Manju Pharkavi Murugesu completed her B.S. and M.S. from the Colorado School of Mines in the Department of Petroleum Engineering under guidance of Professor Prasad and Professor Pylypenko. Murugesu's interest in Carbon Capture, Storage, and Utilization (CCUS) has led her to study the intricate surface chemistry and physics of rocks and their interactions with reservoir fluids and injected CO2, along with the simultaneous reactive transport. Manju is a recipient of PETRONAS scholarship, Chevron fellowship, and E-days Engineer award during her times at Mines. Presently, Manju Pharkavi Murugesu is pursuing her Doctoral degree in the Department of Energy Resources Engineering in Stanford University, where she is a 2019 distinguished Knight-Hennessy scholar.

Manika Prasad is a Professor in the Geophysics Department at the Colorado School of Mines. She has been at Colorado School of Mines (CSM) for the past 14 years, and was previously at the Stanford University and University of Hawaii. She received her B.S. from Bombay University and her M.S. and Ph.D. from Kiel University in Germany. Prasad's main interests lie in understanding microstructural controls on geophysical data. She is the recipient of the Virgil Kaufmman Gold Medal in 2017, the Outstanding Educator Award (2015), and the AAPG-SEG Distinguished Lecturer Award (2012). Known as the “mud queen” among her peers and students, she pioneered integral research in source rich rock and fluid properties using tools and techniques from the geosciences and engineering domains. In addition to her teaching and research duties at CSM, Prasad serves as the 1st Vice President of SEG.

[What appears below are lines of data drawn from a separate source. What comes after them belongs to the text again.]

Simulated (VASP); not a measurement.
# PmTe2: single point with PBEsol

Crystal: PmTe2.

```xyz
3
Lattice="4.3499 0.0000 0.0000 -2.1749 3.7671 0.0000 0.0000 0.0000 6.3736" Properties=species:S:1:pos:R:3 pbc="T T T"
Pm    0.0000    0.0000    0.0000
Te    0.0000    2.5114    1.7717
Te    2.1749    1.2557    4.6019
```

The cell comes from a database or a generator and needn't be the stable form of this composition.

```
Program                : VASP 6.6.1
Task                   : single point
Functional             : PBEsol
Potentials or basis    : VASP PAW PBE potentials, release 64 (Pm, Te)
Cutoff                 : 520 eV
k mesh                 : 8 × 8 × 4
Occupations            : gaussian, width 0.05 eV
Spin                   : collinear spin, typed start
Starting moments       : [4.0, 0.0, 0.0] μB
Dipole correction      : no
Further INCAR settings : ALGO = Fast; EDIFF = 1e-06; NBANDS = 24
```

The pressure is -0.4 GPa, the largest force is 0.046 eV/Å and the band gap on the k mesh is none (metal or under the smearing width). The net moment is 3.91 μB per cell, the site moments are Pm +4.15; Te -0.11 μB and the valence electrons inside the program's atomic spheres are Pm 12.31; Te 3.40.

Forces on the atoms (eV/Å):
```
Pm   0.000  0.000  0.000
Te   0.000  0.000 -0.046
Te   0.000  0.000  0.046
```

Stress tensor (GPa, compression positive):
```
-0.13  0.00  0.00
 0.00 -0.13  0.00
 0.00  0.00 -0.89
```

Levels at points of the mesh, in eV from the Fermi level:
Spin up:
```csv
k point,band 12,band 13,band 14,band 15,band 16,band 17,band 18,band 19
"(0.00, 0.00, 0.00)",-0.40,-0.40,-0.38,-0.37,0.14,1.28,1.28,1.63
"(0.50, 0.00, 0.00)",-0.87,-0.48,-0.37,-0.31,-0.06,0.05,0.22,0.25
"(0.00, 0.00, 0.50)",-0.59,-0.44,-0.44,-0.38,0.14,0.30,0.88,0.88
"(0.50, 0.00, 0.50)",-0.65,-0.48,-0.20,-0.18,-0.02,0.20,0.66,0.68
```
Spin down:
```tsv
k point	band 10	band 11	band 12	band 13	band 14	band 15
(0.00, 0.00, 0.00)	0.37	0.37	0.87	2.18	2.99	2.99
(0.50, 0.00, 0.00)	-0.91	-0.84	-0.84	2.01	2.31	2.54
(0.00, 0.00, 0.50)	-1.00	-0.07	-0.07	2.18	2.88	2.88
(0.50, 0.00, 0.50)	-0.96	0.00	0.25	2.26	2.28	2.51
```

Svitlana Pylypenko is an Assistant Professor in the Chemistry Department at the Colorado School of Mines. She is also involved in the interdisciplinary Materials Science Program at Mines and holds a joint appointment at the National Renewable Energy Laboratory. Prior to joining the Chemistry Department, Svitlana was an Assistant Research faculty in the Department of Materials and Metallurgical Engineering. Svitlana received her B.S. and M.S. in Chemistry and Chemical Engineering from the National Technical University of Ukraine and Ph.D. in Chemistry from the University of New Mexico. Svitlana's group at Mines investigates surfaces and interfaces of applied materials with the emphasis on building relationships between surface composition and structure, material properties, and their performance with the eventual goal to design next generation of materials based on earth abundant elements which provide high efficiency at the fraction of the cost. Research focuses on multi-technique, multiscale analysis, and in situ and in operando studies bridging surface analysis, surface science, and catalysis. Svitlana served as the board member of the AVS Applied Surface Science Division, Rocky Mountain Chapter of AVS, ECS Physical and Analytical Electrochemistry Division. She was a co-chair of 2014 Surface Analysis Symposium and is a co-chair of the upcoming Surface Analysis Symposium, which will be held at the Colorado School of Mines. Svitlana serves as the chair of AVS Educational Materials and Outreach Committee, is involved in the AVS Science Educators Workshop and is a faculty adviser of the Colorado School of Mines AVS student chapter.